MEXICO CITY — Mexico’s president suggested Thursday that talks with the U.S. government over migration and drug trafficking could suffer due to media reports of a U.S. investigation into alleged drug money donations to his 2006 campaign.
President Andrés Manuel López Obrador suggested that U.S. officials should apologize for what he called baseless accusations, saying it would be difficult to sit down and talk about some of the most pressing issues in bilateral ties until that happens.
“I don’t accept this. What I want is for the US government to take a stand,” López Obrador said during his daily morning press conference. “If they don’t have proof, they should apologize.”
“President (Joe) Biden needs to figure this out,” López Obrador said. “How are we going to sit down and talk about the war on drugs when one of their agencies is leaking information and harming me? How are we going to talk about migration, how are we going to talk about the fight against drugs or fentanyl?”
The Biden administration has for some time relied on Mexico’s willingness to accept the return of migrants from third countries as a way to quickly return migrants and asylum seekers at the U.S. southwest border.

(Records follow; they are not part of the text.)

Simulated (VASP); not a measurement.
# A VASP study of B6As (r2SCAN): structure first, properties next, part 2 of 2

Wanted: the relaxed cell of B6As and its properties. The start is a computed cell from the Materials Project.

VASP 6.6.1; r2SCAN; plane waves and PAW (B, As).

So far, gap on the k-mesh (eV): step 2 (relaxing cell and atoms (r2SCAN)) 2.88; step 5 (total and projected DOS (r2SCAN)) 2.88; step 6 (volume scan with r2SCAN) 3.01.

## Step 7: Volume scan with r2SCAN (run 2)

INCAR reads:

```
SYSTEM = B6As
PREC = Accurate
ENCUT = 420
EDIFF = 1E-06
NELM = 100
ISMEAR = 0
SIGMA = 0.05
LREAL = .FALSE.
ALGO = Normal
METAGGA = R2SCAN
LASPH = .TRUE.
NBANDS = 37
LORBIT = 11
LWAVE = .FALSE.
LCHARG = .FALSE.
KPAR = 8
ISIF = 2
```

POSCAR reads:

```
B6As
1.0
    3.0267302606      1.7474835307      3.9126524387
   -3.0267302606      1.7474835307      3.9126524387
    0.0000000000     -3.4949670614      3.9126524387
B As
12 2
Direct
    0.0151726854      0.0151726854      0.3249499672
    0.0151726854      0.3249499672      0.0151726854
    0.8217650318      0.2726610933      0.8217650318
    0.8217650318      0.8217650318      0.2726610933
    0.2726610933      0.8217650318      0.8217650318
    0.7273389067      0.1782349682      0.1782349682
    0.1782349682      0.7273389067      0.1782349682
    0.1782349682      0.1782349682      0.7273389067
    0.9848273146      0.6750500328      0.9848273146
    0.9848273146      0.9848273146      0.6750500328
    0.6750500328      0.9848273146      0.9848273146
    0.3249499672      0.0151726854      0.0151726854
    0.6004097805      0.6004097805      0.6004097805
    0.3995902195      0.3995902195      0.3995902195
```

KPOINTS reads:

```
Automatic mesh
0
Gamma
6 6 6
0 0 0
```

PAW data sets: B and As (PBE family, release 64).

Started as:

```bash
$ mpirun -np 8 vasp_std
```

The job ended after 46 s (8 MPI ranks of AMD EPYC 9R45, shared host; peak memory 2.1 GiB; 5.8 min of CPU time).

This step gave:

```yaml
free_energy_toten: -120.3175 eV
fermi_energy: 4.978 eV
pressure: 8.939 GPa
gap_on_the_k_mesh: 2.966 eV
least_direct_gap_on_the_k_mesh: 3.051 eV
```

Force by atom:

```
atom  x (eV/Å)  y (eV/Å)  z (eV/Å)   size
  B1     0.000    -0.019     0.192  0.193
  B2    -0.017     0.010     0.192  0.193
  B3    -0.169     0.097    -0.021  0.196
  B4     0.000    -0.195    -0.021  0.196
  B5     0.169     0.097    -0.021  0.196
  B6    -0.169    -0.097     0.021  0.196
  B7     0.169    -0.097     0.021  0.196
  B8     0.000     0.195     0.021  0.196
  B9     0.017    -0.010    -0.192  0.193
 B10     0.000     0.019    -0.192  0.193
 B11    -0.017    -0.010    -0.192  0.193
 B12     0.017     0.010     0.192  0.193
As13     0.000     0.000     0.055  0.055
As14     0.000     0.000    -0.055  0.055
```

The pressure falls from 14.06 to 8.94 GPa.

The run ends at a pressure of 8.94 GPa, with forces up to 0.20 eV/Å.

It would be a political problem for Biden if Mexico refuses to continue doing so, or its already feeble efforts to ease the flow of deadly opioids made in Mexico and smuggled into the United States.
López Obrador – who later pointedly called former President Donald Trump “my friend” in the briefing – did not specify who he wanted to apologize to, but suggested the US State Department say something.
“Doesn’t the State Department, the Justice Department, have any information?” he said, calling the media reports “interventionism” in Mexico’s internal affairs.
López Obrador has denied old allegations that drug traffickers may have given around $2 million to his first, failed bid for the presidency – he lost in 2012 and ultimately won in 2018 – and previously called the reports a US attack on his government and his Morena side. The Mexican presidential elections of June 2.
Claudia Sheinbaum, the presidential candidate for López Obrador’s Morena party, has a commanding lead in opinion polls for the June 2 elections. But Mexico’s persistently high levels of violence — and Sheinbaum’s pledge to continue López Obrador’s policy of not confronting drug cartels — leave one of the ruling party’s most vulnerable flanks.
According to reports from ProPublica, Insight Crime and Germany’s Deutsche Welle, the DEA in 2010 investigated claims by a cooperating drug trafficker and a former campaign adviser that leaders of the Beltrán Leyva drug cartel had given the money to close confidantes of López Obrador in 2006.
But a wiretap of a conversation between the DEA informants and one of López Obrador’s top aides did not actually confirm the donations, and US officials later ordered the politically sensitive case closed.
Mike Vigil, the DEA’s former chief of international operations, feared the latest dispute could damage U.S.-Mexico cooperation on countering drug trafficking, in much the same way as the 2020 U.S. arrest of a former Mexican minister of Defense, General Salvador Cienfuegos.
López Obrador has long complained about the actions of U.S. Drug Enforcement Administration agents in Mexico, and after Cienfuegos’ arrest, he imposed restrictions on U.S. agents in Mexico.
“It’s just terrible. It will mean more drugs coming into the United States and more violence happening in Mexico,” Vigil said. “It’s even worse than when Cienfuegos was arrested.”
“This is a direct attack on him. Second, he sees it as having an impact on the presidential campaign or the upcoming presidential elections,” Vigil said. “Now if we thought relations with Mexico were bad, they will go from worse to almost non-existent.”
López Obrador has long been angry about perceived American interference. He alleged that the U.S. arrest of Cienfuegos, the former defense secretary, was part of a DEA plot to weaken Mexico’s armed forces and give U.S. agents free rein in Mexico.
Cienfuegos was arrested at a Los Angeles airport in 2020, accused of participating in an international drug trafficking network and money laundering.
Mexico demanded Cienfuegos’ release and reportedly threatened to expel U.S. agents unless he was returned. The United States dropped the charges and sent him back. Mexico quickly cleared Cienfuegos of any wrongdoing and later blocked visas for U.S. agents and limited the work they could do in Mexico.